- Foreigner saxophonist Thom Gimbel will share the stage with Norman North High School’s vocal choir during the band’s performance of “I Want to Know What Love Is” at its appearance at Riverwind Casino.
There are a few songs in the canon of classic rock music that are ubiquitously known: Journey’s “Don’t Stop Believin’,” Lynyrd Skynyrd’s “Sweet Home Alabama” and Bruce Springsteen’s “Born to Run.”
One could argue that Foreigner — led by the songwriting talents of English guitarist and band co-founder Mick Jones (not to be confused with The Clash founding lead guitarist with the same name) — has multiple entries in the annals of timeless radio. The band has 16 Top 30 hits. Entire generations were raised on hits like 1981’s “Waiting for a Girl Like You” and ’82’s “Juke Box Hero.”

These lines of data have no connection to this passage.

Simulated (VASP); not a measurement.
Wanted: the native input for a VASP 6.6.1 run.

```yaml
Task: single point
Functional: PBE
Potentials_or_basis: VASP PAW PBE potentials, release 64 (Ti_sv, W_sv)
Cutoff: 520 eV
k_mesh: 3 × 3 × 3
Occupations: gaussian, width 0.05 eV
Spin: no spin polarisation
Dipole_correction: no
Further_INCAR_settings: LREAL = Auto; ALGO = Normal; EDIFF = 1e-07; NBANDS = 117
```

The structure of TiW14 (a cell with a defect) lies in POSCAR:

But chief among all its work might be “I Want to Know What Love Is,” the ’84 soft-rock ballad written for the band’s fifth studio album Agent Provocateur. The song has and will continue to live well past its initial release thanks to a relatable refrain bolstered by a chorus that featured the New Jersey Mass Choir as support for former vocalist Lou Gramm.
Jones has stated in interviews that “I Want to Know What Love Is” was written with a vocal choir in mind. Throughout the band’s history, a choir has occasionally been invited on stage to join Foreigner for the song. But in recent years, the band has made a tradition out of inviting local school choirs to assist them with the song onstage. An appearance always includes a $500 band contribution to the school’s music program.
When Foreigner takes the stage at Riverwind Casino’s Showplace Theatre, it has agreed to bring a choir from Norman North High School for the classic tune.
The concert is set to begin 8 p.m. April 27 at the casino, 1544 State Highway 9, in Norman. Tickets to the show are sold out.
Norman North students will also be selling Foreigner CDs at the show to raise money for the band’s charity partner The Grammy Foundation.
Thom Gimbel, who has played guitar and saxophone for Foreigner as a full-time band member since 1995, said in a recent interview with Oklahoma Gazette that the band began inviting school performers on stage about seven years ago as Jones’ way of supporting music education in public schools.
“So many of the schools are having their music programs taken away,” Gimbel told Gazette. “We really want to ask people to do what you can and get with your board of education or the superintendent and tell them you’re in favor of keeping music education in schools.”
The chance to perform onstage during a sold-out rock concert is a more thrilling opportunity than most vocal students could ever hope for. Gimbel said the band’s school donation technically makes the appearance many of the students’ first paid gig.
“We get a kick out of it,” he said, “and hopefully it gives them some experience that they can draw on later on in life if they decide to become performers.”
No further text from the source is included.